This is partly because teams with a diversity of perspective and lived experience make better decisions, from both a risk and an opportunity standpoint. But it’s also because if you want strong financial returns, you need to be working with and investing in teams that look like and understand the market – whether you’re investing in a public company, a private markets fund, or choosing a team of asset managers to work with.
In a bear market, where the risks of every financial decision only feel more amplified, this is even more important. Research published in the Harvard Business Review in 2021 found that when women join the C Suite, businesses become both less risk seeking and more open to change – that is they “embraced transformation while seeking to reduce the risks associated with it.”

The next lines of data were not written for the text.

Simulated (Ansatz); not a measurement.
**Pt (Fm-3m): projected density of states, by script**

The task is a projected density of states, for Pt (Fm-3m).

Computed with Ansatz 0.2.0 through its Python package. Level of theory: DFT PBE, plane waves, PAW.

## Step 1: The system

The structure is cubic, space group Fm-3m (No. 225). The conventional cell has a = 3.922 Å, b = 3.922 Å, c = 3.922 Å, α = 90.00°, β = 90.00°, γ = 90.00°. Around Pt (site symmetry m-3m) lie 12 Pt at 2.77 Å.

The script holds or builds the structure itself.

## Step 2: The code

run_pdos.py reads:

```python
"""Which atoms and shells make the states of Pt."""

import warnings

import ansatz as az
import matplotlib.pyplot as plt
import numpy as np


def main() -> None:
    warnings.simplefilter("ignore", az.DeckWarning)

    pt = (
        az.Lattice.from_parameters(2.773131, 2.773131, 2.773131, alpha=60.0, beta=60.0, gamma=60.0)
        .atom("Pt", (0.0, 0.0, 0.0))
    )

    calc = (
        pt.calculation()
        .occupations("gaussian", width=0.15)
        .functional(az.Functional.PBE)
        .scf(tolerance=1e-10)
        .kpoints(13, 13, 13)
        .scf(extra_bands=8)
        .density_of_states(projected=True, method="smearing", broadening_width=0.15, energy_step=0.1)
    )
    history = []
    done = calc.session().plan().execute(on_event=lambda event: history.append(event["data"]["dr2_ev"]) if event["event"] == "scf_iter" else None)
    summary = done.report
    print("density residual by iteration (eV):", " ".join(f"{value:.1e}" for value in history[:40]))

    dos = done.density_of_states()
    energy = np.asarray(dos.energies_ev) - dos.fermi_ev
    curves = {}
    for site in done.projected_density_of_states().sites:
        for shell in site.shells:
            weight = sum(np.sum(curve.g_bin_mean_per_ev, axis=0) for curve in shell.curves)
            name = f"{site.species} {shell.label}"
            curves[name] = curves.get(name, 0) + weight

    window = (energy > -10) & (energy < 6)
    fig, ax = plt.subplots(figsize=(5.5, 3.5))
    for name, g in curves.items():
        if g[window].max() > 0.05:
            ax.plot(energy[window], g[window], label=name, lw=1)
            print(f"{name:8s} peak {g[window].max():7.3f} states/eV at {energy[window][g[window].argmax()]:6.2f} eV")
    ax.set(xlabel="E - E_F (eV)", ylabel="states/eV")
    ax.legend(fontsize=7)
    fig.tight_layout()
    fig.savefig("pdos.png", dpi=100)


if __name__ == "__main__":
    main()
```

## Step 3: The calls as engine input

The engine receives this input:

According to Parallelle Finance, an investment research firm focused on gender lens equity and fixed income investing, the recent performance of gender lens equity funds tends to be generally aligned with the broad market. The coverage universe includes 32 gender lens equity funds, which have criteria with at least one stated gender equality threshold, including 14 global equity funds and 18 regional offerings. Asserting that the asset class calls for an expanded investment universe, Parallelle believes that “continued advancement in corporate equality metrics will provide opportunities for gender lens funds and portfolios to demonstrate long-term outperformance.”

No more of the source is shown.